Peace is essential for the vibrancy of human beings and the fullness of happiness in our moral ecology which respects life and supports human development and community (Danesh, 2006; Kotler, 2007; Lam, 2015; Novak, 1996, Murphy, 1999; William and Murphy, 1990; Thompson, 2002). Peace exists in our just relationships with ourselves, others and nature. Harris and Synott (2002, p. 4), two distinguished peace educators, state that peace education as “teaching encounters” that should draw out for people the (1) desire for peace, (2) non-violent alternatives for managing conflict; (3) and the skills for critical analysis of the structural arrangements that produce and legitimate injustice and inequality. Business education is advocated to include peace education when business schools want to embrace their role as peace builders (Graham and Requejo, 2017; Institute for Economics & Peace, 2018; United Nations Education, Scientific and Cultural Organization, 2018). It is exceptional to find any business school that will write the desire for peace and the skills of conflict resolution as the outcomes of marketing education. Will marketing educators be requested to enhance students’ desire for peace when they teach students to learn how to use consumer analytics, artificial intelligence or big data for being more competitive?

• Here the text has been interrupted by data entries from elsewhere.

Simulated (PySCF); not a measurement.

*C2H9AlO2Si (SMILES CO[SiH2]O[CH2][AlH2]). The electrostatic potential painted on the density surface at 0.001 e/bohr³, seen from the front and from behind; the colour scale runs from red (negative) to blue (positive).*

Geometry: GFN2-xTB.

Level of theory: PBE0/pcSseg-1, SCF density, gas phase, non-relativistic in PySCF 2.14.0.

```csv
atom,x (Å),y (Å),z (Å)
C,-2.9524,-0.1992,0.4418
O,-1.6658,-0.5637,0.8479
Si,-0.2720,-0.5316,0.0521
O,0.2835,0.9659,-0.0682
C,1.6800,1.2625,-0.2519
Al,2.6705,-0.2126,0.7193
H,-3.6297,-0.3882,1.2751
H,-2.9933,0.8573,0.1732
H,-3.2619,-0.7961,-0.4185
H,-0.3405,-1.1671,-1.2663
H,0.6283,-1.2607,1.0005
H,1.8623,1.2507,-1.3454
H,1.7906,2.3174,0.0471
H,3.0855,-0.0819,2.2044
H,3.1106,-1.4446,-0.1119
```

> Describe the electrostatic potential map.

Many business educators hope students to have more consciousness of themselves and others in their choices, in particular when there are pervasive on-line business education and increasing violence in social media technologies in the United States (Carr, 2008; Dolby, 2013; Konrath, O’Brian and Hsing, 2011; Natale and Libertella, 2016; Waddock and Lozano, 2013). From the author’s twenty-one years of experience with her business students in the United States, Hong Kong and China, she finds that most students tend to accept the business reality as a battle field rather than a system for human flourishing. She assesses more students are distracted and self-centered in the classrooms. She examines the common approach of teaching marketing is at best a piecemeal approach. Such an approach denies the inherent characteristic of wholeness of students and their calling. Students are trained to fulfill marketing functions1 for the sake of organization objectives without being taught to treat people as sacred beings, and being critical to injustice in the global market structure. She believes that it is a priority to guide her students through a broad range of classroom activities to understand and experience how marketing relates to our human well-beings, to discover who they are, to awaken their conscience, to aid them to use their conscience as their witness of the laws written on their heart, to assist them in developing awareness of certain virtues, to rouse their empathy toward others, and to encourage them to commit to the highest Good with their free will and wise choices.